Princess Rita Jenrette Boncompagni Ludovisi – previously Rita Carpenter, the ex-wife of Republican US Representative John Jenrette – has been kicked out of the Casino dell’Aurora, a luxury villa in Rome she formerly shared with the Italian prince Nicolò Boncompagni.
The former actress from Texas was evicted from the Baroque-style residence located a few meters from the Quirinal Palace after an inheritance disagreement with the prince’s heirs. Ms Jenrette inherited the house and was confirmed as his legatee in his will after the prince’s passing in 2018. For five years, however, Mr. Ludovisi’s heirs have maintained that their late father mistreated them and mishandled his riches – and that their grandpa wanted them to inherit the villa.
A civil court consequently mandated that the house be sold to settle the monetary dispute. State officials auctioned off the Casino dell’Aurora four times in 2022. The mansion was valued at €471 ($519) million at the first auction on January 18, 2022. The price was decreased to to €376 ($414) million in a second auction on June 30, to €301 ($331) million in a third sale on April 30, and to €180 ($198) million in a final auction on October 18.
The Texan princess described the eviction as “unexpected and unjust,” and claimed to have sought to negotiate with her late husband’s children. “What a brutal end to my beautiful life with my beloved Nicolò”, she stated on Wednesday. “I’ve been up for 72 hours, I’m being brutally evicted from a home [in] which I’ve lovingly taken care of for the past 20 years,” she later tweeted early Thursday morning.
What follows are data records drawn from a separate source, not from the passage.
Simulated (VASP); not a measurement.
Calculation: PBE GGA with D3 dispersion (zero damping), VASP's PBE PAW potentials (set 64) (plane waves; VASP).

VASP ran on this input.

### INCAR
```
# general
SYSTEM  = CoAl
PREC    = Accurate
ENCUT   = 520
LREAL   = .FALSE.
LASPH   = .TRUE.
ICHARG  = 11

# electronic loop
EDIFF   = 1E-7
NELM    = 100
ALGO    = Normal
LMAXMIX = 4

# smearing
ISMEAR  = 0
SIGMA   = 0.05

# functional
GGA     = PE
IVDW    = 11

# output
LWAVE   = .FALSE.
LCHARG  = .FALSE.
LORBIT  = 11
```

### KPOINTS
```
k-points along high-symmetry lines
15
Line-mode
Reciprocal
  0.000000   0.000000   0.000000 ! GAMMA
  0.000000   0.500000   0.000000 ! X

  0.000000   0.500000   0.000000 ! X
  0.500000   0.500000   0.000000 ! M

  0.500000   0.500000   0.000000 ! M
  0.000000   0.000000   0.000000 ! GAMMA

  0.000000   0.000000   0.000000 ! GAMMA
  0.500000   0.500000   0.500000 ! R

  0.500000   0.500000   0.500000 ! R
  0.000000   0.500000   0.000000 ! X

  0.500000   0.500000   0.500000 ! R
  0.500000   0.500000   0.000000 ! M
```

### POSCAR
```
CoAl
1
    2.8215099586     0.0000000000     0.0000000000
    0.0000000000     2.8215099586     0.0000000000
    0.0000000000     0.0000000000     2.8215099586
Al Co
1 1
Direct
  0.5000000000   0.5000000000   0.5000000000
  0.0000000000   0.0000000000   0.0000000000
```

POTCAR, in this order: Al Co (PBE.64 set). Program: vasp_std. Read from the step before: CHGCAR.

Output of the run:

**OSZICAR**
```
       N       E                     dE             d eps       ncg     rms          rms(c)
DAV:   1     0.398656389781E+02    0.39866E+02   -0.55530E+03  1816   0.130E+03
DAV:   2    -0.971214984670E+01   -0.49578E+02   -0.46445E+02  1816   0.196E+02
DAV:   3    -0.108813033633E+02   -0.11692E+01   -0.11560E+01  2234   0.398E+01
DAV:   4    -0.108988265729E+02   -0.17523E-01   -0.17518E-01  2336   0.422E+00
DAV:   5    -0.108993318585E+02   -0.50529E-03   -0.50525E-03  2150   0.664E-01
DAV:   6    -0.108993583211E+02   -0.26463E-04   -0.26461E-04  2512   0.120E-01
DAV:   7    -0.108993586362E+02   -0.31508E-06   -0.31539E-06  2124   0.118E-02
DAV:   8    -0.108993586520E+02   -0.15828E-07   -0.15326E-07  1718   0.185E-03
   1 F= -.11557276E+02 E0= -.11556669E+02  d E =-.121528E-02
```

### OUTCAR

The villa boasts a Michelangelo statue that was recently discovered in itsyard, as well as an authentic Caravaggio painting that is the only known ceiling piece by the Baroque-era artist.

Before his new life in the Italian capital, Rita Carpenter had been married to John Jenrette, a former US legislator who was implicated in the Abscam corruption scandal, resigned in 1980, and later served time in jail. She described having sex with Jenrette on the steps of the US Capitol building in a well-publicized 1981 Playboy magazine interview.